Published online by Cambridge University Press: 06 July 2010
Background
Community Language Learning (CLL) is the name of a method developed by Charles A. Curran and his associates. Curran was a specialist in counseling and a professor of psychology at Loyola University, Chicago. His application of psychological counseling techniques to learning is known as Counseling-Learning. Community Language Learning represents the use of Counseling-Learning theory to teach languages. As the name indicates, CLL derives its primary insights, and indeed its organizing rationale, from Rogerian counseling (Rogers 1951). In lay terms, counseling is one person giving advice, assistance, and support to another who has a problem or is in some way in need. Community Language Learning draws on the counseling metaphor to redefine the roles of the teacher (the counselor) and learners (the clients) in the language classroom. The basic procedures of CLL can thus be seen as derived from the counselor–client relationship.

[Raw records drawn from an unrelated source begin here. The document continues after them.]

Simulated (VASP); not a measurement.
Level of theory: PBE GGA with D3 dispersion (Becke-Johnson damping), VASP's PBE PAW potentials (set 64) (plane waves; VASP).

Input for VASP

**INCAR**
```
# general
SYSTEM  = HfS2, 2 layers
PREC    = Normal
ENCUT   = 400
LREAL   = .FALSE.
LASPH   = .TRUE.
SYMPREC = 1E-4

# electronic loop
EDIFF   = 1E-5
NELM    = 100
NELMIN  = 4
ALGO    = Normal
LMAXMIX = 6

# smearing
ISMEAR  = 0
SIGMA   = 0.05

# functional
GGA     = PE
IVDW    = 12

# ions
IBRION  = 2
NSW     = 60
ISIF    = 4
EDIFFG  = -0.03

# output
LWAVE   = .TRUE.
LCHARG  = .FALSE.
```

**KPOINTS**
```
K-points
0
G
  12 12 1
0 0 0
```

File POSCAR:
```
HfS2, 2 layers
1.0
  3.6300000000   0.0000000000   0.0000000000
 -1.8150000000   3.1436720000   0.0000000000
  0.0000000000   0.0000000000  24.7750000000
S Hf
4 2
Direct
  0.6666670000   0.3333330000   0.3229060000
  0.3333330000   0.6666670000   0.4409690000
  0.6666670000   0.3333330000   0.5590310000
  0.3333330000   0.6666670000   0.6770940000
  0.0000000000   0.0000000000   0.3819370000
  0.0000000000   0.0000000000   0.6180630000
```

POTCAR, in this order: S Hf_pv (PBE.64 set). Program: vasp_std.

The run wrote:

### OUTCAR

CLL techniques also belong to a larger set of foreign language teaching practices sometimes described as humanistic techniques (Moskowitz 1978). Moskowitz defines humanistic techniques as those that
blend what the student feels, thinks and knows with what he is learning in the target language. Rather than self-denial being the acceptable way of life, self-actualization and self-esteem are the ideals the exercises pursue. [The techniques] help build rapport, cohesiveness, and caring that far transcend what is already there … help students to be themselves, to accept themselves, and be proud of themselves … help foster a climate of caring and sharing in the foreign language class.